Processing
I am living in New York NY again, with my husband and two children.
What, two?!
Yes, dear reader, I guess it really has been a while. Child number 2 (Mia) is a healthy lovely 2 1/2 year old, born here in Manhattan. We moved for my husband's work, he was transferred for a multi-year stint. Ray is a thriving kindergartener, and he fits perfectly among all the other children, being a cosmopolitan international bilingual handsome young man. ;) Not that I am biased or anything.
The years have been very full. I have a lot of things to write about.
But before that, I will try to write a little about Dad, as I remember him.
Dad was
(blanking here, give me a minute)
I can hear the jingle of keys as he removes them from his fanny pack on the other side of the door of the apartment, mom and dad's apartment in mountain view. He's about to come in, and everything will be normal again, and the last three years will have been a dream, he was never gone. It will all be exactly like this, my last memory of my father.
We're going to go to Rancho San Antonio. It's August. He has his trademark look, khakis and a sweater. Under the sweater is a T-Shirt, preferably black, with a logo of a radio station (he is the engineer that gets shit done at radio stations), or 'Still Plays with Trains' (he's a train lover) or, maybe an anime shirt that I got him from an anime convention long ago.
He will give a breathy 'Hi!' and give mom a smooch through his mustache, that when smooching, pokes out kind of like a walrus. Then he will plop down, a little bit heavily, into his office chair / geek space set up in the living room with his linux desktop, an ancient version of chrome that some hacker got to work on debian 3 because he is not a fan of standard OSes. There's the latest panel of Megatokyo on the background, which I used to love in 2003 but haven't read in ages, and I feel just a little bit happy and weird that he still reads it after I introduced him to it a decade ago. He has a microphone set up and it's a really nice mic, for capturing his beautiful deep voice that he has a right to be proud of. He started a cool hobby as a narrator for Audible books, and he's in the middle of three different narration projects at the moment, which you can tell the second he opens his email there in the living room on a giant monitor for all to see. There are also recruiter emails, because he is a systems engineer in high demand in silicon valley. He was always good at computers, anything technical really. But I digress.
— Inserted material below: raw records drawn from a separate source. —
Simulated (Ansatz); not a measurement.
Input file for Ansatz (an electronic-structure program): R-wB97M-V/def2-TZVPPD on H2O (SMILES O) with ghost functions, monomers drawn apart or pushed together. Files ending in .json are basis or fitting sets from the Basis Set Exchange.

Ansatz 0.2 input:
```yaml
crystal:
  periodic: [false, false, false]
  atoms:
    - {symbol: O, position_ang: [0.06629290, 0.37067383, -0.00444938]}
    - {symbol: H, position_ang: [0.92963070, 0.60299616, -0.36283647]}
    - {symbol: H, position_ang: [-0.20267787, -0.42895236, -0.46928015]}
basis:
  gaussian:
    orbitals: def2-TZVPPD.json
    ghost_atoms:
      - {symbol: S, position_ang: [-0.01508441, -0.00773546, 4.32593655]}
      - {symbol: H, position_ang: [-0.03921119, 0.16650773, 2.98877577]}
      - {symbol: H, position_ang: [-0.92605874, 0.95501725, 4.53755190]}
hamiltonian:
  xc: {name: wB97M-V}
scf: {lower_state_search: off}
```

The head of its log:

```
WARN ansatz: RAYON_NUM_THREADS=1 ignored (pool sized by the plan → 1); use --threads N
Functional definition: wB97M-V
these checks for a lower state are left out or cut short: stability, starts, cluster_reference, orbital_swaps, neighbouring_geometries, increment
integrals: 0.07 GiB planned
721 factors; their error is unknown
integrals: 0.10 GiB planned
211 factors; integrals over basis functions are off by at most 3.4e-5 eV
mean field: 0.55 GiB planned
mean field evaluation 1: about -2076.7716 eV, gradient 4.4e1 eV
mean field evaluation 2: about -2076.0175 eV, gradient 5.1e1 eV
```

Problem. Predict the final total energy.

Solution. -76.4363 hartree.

He has to do a couple of maintenance type tasks for work, because his position has shifts where you have to be on-call in case shit goes down and you need a guy to call. He is the guy, the technical guy, that people call to fix things when things go south.
For a while after his death I blamed his work for the stress on his heart. The doctor said the cause of death was a hypertensive heart attack, I read that as being his work's fault. He gave his heart strain because he was in pretty stressful work situations, like all the time, probably. But I think he probably thrived on that, got thrill and meaning out of a series of normal jobs at regular companies, because when he was needed, he was really goddamn needed.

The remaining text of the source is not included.